Wednesday, November 14, 2012

Lockerbie Residents Give City Officials Thumbs Down To Fire Station

Lockerbie residents heard from Deputy Mayor Deron Kintner and other city officials at a neighborhood meeting discussing plans to relocate Fire Station #7 from Mass Avenue to the vacant North Lockerbie parcel to make room for a $40 million redevelopment plan in the 500 block of Mass Avenue. Kintner confirmed the Lockerbie site is the City's number one and only site currently under consideration by city officials. Kintner and Fire Chief Brian Sanford acknowledged they had not expected such strong opposition from neighborhood residents to the planned location. Residents last month voted unanimously to oppose the proposed site.

Many residents were angered they didn't learn of the proposed site until after the City approved the adoption of a TIF ordinance expanding the downtown TIF district to include proposed redevelopment areas along Mass Avenue and the North Lockerbie parcel to the TIF district. Kintner insisted the City's hands were tied by state procurement laws which did not permit discussion of the content of competing proposals during a confidential RFP process for the redevelopment of the Mass Ave block that currently houses IFD's headquarters, Fire Station #7 and a credit union.

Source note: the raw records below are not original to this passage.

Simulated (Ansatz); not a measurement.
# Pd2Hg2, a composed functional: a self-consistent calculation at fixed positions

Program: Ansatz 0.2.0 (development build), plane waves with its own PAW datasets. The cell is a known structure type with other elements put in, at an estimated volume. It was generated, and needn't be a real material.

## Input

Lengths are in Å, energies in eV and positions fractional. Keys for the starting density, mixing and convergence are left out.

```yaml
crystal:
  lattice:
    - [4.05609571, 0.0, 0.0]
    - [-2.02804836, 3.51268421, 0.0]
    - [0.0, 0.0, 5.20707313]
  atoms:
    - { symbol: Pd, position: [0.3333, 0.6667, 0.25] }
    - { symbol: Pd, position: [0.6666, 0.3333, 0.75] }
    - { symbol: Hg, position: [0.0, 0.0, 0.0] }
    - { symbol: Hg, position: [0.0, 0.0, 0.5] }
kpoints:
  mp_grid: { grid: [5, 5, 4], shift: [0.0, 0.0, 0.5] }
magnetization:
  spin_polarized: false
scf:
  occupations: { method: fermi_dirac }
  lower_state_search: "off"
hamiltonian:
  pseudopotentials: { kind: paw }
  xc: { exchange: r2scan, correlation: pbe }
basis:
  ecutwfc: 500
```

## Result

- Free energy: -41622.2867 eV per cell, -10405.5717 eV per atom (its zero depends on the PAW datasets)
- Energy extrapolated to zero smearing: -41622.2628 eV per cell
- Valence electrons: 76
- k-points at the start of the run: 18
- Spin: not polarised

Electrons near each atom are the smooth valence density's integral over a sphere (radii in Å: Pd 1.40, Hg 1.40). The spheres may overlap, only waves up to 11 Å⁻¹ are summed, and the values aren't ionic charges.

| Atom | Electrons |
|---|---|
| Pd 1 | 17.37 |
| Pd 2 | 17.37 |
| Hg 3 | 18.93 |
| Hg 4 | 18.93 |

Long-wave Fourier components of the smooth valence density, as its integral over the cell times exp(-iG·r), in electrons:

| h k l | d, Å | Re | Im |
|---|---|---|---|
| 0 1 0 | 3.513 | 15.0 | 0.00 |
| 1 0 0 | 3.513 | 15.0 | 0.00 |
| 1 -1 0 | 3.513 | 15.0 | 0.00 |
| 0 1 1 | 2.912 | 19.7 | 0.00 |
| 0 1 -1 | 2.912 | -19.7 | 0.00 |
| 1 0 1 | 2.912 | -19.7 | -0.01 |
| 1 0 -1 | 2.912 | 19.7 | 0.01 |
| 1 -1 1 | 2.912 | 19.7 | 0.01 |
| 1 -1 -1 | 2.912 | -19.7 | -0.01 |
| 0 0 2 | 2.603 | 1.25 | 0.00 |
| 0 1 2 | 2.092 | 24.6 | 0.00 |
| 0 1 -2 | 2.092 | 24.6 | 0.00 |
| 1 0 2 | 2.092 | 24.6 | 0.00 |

Kintner told residents that after the City began undertaking the RFP process, it was approached by developer Joe Whitsett about gaps he had in his proposed redevelopment of the North Lockerbie parcel, which he said required city assistance. The City retained the services of CBRE, which tasked Gordon Hendry, a vice-president of its local office and a veteran of Mayor Bart Peterson's administration with finding a suitable site for relocating the fire station. Hendry told residents that it was his determination that the North Lockerbie site best fulfilled the criteria for a new fire station. Whitsett, who was not in attendance at the meeting, agreed with city officials to modify his original mixed use development project he had proposed to the neighborhood association which met with community approval. City officials confirmed the proposed fire station would substantially alter Whitsett's original plan, which called for dense residential blended with a mixed use of commercial and retail space.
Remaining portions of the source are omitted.